The year ended, leaving me, with a surprise. I know it’s now the new year and we are supposed to be looking forward but before I do, I need to TURN BACK to the old year for a minute. I need to process something I wasn’t expecting.
I found Christmas this year. I thought it was lost to me. It never really felt like Christmas. For you too? (What does Christmas feel like, really? Why can’t it change from year to year?) There was no snow. The boys were wearing hoodies not winter jackets. It was grey every day.
Advent was non-existent in our house. I didn’t decorate other than a few table decorations because we were having the staff over one night. The tree went up because the boys expected one (rightly so). But other than that, I opened a few boxes and closed them up again. I didn’t have the energy or spirit. I didn’t even set up our nativity scene, something I usually love.
So I fully expected nothing from Christmas. I hadn’t done my duty to prepare. Because it fully depends on our doing to experience Christmas, right? To wonder at the Christ child’s birth, we have to do advent readings. Attend church. That’s what we’re told, maybe not in words.
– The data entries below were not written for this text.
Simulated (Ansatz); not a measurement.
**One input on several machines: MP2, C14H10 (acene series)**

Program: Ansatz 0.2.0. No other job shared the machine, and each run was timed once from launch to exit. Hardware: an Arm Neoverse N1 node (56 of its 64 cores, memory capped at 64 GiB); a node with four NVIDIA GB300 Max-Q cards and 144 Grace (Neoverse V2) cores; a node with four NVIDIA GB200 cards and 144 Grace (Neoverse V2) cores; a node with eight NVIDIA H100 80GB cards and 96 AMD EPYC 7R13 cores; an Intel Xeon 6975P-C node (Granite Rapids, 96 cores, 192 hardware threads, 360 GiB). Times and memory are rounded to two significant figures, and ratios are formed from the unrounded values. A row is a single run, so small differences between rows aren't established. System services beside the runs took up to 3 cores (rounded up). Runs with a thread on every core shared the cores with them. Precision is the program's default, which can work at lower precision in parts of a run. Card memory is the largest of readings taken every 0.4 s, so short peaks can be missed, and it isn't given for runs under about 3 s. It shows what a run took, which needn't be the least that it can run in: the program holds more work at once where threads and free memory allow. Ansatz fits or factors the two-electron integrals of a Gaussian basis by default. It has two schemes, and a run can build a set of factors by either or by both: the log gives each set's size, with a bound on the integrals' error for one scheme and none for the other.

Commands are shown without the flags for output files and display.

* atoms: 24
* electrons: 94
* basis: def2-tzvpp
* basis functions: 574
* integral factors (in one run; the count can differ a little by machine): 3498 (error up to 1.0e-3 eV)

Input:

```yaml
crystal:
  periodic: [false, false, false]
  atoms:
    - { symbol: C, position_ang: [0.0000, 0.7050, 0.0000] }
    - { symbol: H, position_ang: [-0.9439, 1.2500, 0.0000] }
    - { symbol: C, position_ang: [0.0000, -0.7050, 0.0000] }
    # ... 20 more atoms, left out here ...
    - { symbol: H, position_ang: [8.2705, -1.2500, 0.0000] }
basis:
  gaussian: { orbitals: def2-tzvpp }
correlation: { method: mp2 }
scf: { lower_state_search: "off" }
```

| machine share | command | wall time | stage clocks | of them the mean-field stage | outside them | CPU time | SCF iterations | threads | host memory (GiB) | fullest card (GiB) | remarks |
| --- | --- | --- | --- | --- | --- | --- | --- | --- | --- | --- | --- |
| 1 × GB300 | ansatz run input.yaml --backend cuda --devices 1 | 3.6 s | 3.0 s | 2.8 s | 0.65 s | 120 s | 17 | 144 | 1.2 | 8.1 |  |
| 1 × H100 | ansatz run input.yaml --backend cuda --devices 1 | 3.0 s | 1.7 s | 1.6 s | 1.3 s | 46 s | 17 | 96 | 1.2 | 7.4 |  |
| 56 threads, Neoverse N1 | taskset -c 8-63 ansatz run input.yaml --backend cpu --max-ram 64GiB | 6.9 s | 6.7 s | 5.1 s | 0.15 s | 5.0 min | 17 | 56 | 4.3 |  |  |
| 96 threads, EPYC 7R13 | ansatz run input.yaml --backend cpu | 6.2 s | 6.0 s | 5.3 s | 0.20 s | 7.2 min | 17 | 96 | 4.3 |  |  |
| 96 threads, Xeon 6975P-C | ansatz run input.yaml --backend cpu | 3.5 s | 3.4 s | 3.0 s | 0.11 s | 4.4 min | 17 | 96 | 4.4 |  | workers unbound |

To feel Christmasy, the house must be cleaned and decorated to the nines. Our freezers must be loaded with baking and treats. We pressure ourselves every year.
It’s not just Christmas, either. Easter is starting to feel the same. It’s becoming something else to do rather than experience. We’ve messed it up. It all depends solely on us. All.Of.It. We think.
If we don’t participate, we tell ourselves, then we don’t deserve to see Jesus. That’s how I thought deep down although I probably wouldn’t have admitted it. I’m not saying that baking and decorating and Advent are bad. But what about grace? The outside glitter is okay but if it becomes the idol of Christmas then we need to TURN AWAY from it.
My TURNING AWAY this Christmas was rebelling against the status quo and being too exhausted to bother with it all. I’m weary of doing and chasing. I just said no to it all.
Saying no was the best gift I could’ve given myself. In the empty spaces that not baking, decorating, going and doing left behind, those spaces were filled with quiet, rest, and peace.
I thought I wouldn’t see Jesus this Christmas because I hadn’t done my part. After all, I had said no to Him. Rather, I had said no to the imposter that says to worship him I have to work hard to know him, I have to chase but never catch him. (Lynne Hybels in her book, Nice Girls Don’t Change the World, first clued me into this imposter.) I thought I had lost Christmas.
But the real Jesus, showed up in the quiet, in the rest and most of all, in the peacefulness of our home. I didn’t recognize him at first because I’ve been too focused on the imposter and the lies he’s been whispering. I believed all I deserved was a lump of coal. Naughty girl.
As I TURN BACK to the last couple of weeks, I see the presence of Jesus in our home and our lives. I was thinking about another problem one day and God showed me that sometimes when we think He is far from us, He’s actually sitting right beside us. Sometimes He waits for us to TURN TO Him. Other times He TURNS TO us first. And still others, He just sits with us. But in all of these situations, He is near. He is loving us. Even when we think He has abandoned us.
That’s what I see, when I TURN BACK to Christmas 2015. I see wisps of his presence in the boys’ laughter and twinkling eyes. I see Him in the rest, against all odds, both my husband and I experienced. I see Him in the funny things Whiskers, our pet dwarf rabbit, does. I see Him in late night movies and chicken wings. And so much more.
The emptiness brought fullness. The stopping instead of doing, brought focus. It all brought me face-to-face with the real Jesus. The true gift. Unexpected. Undeserved.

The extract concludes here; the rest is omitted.